Emacs: url-retrieve-synchronously and set-buffer-multibyte
| emacs
As part of preparing Emacs News, I have some code that makes a list of headlines from RSS feeds like the one from Planet Emacslife and the news posts from the Org Mode mailing list (posts with [BLOG]
in the subject line). The problem was that Unicode characters ended up being weird (like é), so I usually ended up deleting them, looking up the correct characters, and replacing them.

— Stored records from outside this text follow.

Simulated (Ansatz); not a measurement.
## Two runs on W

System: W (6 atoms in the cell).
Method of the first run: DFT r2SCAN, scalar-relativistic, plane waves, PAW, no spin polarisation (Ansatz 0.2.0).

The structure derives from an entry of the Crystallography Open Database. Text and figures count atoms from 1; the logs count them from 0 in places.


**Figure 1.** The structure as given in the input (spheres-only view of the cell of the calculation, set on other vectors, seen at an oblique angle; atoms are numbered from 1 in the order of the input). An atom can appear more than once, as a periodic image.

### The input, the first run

Thanks to this Reddit thread, I found out that all
I needed to get UTF-8 properly interpreted was to
add (set-buffer-multibyte t)
once I was in the
buffer.
Here's the source code now:
(require 'url) (require 'xml-rpc) (defun my-org-list-from-rss (url from-date &optional to-date) "Convert URL to an Org list. Return entries between FROM-DATE and TO-DATE. FROM-DATE and TO-DATE should be strings of the form YYYY-MM-DD." (with-current-buffer (url-retrieve-synchronously url) (set-buffer-multibyte t) ;; This fixes accented characters (goto-char (point-min)) (re-search-forward "<\\?xml") (goto-char (match-beginning 0)) (let* ((feed (xml-parse-region (point) (point-max))) (from-time (org-read-date nil t from-date)) (to-time (if to-date (org-read-date nil t to-date))) (is-rss (> (length (xml-get-children (car feed) 'entry)) 0))) (mapconcat (lambda (link) (format "- %s\n" (org-link-make-string (car link) (cdr link)))) (if is-rss (mapcar (lambda (entry) (cons (xml-get-attribute (car (or (seq-filter (lambda (x) (string= (xml-get-attribute x 'rel) "alternate")) (xml-get-children entry 'link)) (xml-get-children entry 'link))) 'href) (elt (car (xml-get-children entry 'title)) 2))) (-filter (lambda (entry) (let ((entry-date (elt (car (xml-get-children entry 'updated)) 2))) (and (org-string<= from-date entry-date) (or (null to-date) (string< entry-date to-date))))) (xml-get-children (car feed) 'entry))) (mapcar (lambda (entry) (cons (caddr (car (xml-get-children entry 'link))) (caddr (car (xml-get-children entry 'title))))) (-filter (lambda (entry) (let ((entry-time (date-to-time (elt (car (xml-get-children entry 'pubDate)) 2)))) (and (not (time-less-p entry-time from-time)) (or (null to-time) (time-less-p entry-time to-time))))) (xml-get-children (car (xml-get-children (car feed) 'channel)) 'item)))) ""))))